It is important to note that most simulation software packages calculate fault levels at all busses in what appear to be a ‘simultaneous’ basis. However, what actually happens is the software calculates a fault at each location in sequence and then plots / tabulates the results as a single set of data. This can mask the problems that may be occurring with the calculation process, and it is therefore recommended to carry out an analysis of a single fault in a remote location in order to understand the issue, should results be of concern.
Lastly, it should also be noted that this explanation is focused on bolted, 3phase faults for simplicity, but can also apply to unbalanced faults.
Constant Current Output of Grid Following Inverters
When there is a large presence of GFL on a network, and particularly in weak systems (low grid fault level), the problem that can occur is the constant current output of the GFL can displace the retained voltage on the unfaulted busbars. In strong systems, and networks with only a small value of GFL this impact is negligible and not observed, however in weak networks, or networks with high GFL penetration this can be observed more closely. In some cases a network with a low fault level can show a higher fault level on a local busbar, as the
Consider a simple test network as shown below. The model is based on a 33 kV distribution systems, with three identical 2.5 MVA, Dyn11, Z=7.0% transformers, supplying a local 400V switchboard, interconnected via 3c185mm2 aluminum cable, each 10 km long (chosen to highlight the effect). The cable type and lengths are deliberately selected to show differing retained voltages on the HV systems. The grid infeed is set with a nominal fault current of 5kA X/R ratio of 10, through all studies. A 100 MVA GFL and 100 MVA GFM are added to the HV1 busbar, to show the model behaviour.
With the GFL in service, if a fault is applied at LV3 , the bus voltage at LV3 will collapse to 0, but across the rest of the network will remain higher, depending on the system strength and impedances between the source, and the busbars, and fault. Considering the plot below the retained voltages at HV1, HV2 and HV3 are 1.3pu, 1.25pu and 1.2pu respectively, due to the constant current output of the CFG. Such voltages are not credible, and are a result of the calculation method adopted by IEC 60909.

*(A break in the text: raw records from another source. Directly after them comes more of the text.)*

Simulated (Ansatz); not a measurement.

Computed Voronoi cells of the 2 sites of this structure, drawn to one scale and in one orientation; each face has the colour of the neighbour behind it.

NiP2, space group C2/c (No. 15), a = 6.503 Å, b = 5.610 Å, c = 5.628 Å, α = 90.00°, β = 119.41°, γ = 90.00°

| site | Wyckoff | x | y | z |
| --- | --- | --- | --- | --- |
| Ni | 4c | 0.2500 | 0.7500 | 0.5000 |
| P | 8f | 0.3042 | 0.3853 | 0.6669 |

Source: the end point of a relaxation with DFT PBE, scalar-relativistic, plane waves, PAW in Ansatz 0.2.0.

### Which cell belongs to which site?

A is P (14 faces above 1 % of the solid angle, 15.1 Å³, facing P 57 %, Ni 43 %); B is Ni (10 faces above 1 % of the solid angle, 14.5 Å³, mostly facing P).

Figure 1: IEC 60909 Base Calculation with full CFG and high retained Voltages
Voltage Controlled Output of Grid Following Inverters
A second and equally important point is that the output of a GFL during a fault is set by the control logic within the GFL. Typically the GFL fault output is triggered by a threshold setting Vth, which is usually set to 0.9pu. Therefore during a fault on a remote busbar the retained voltage may not fall enough to actually trigger a response from the GFL, whilst the IEC approach assume that it will always contributed, this can therefore lead to unrealistic values in the output. The formulation within DIGSILENT for the Complete Method is shown below

An example of a typical control logic is shown below (from the WECC ‘REEC_C’ model), with the reactive current injection loop shown in the red box. Whilst this is a typical, most CFG follow a very similar principle.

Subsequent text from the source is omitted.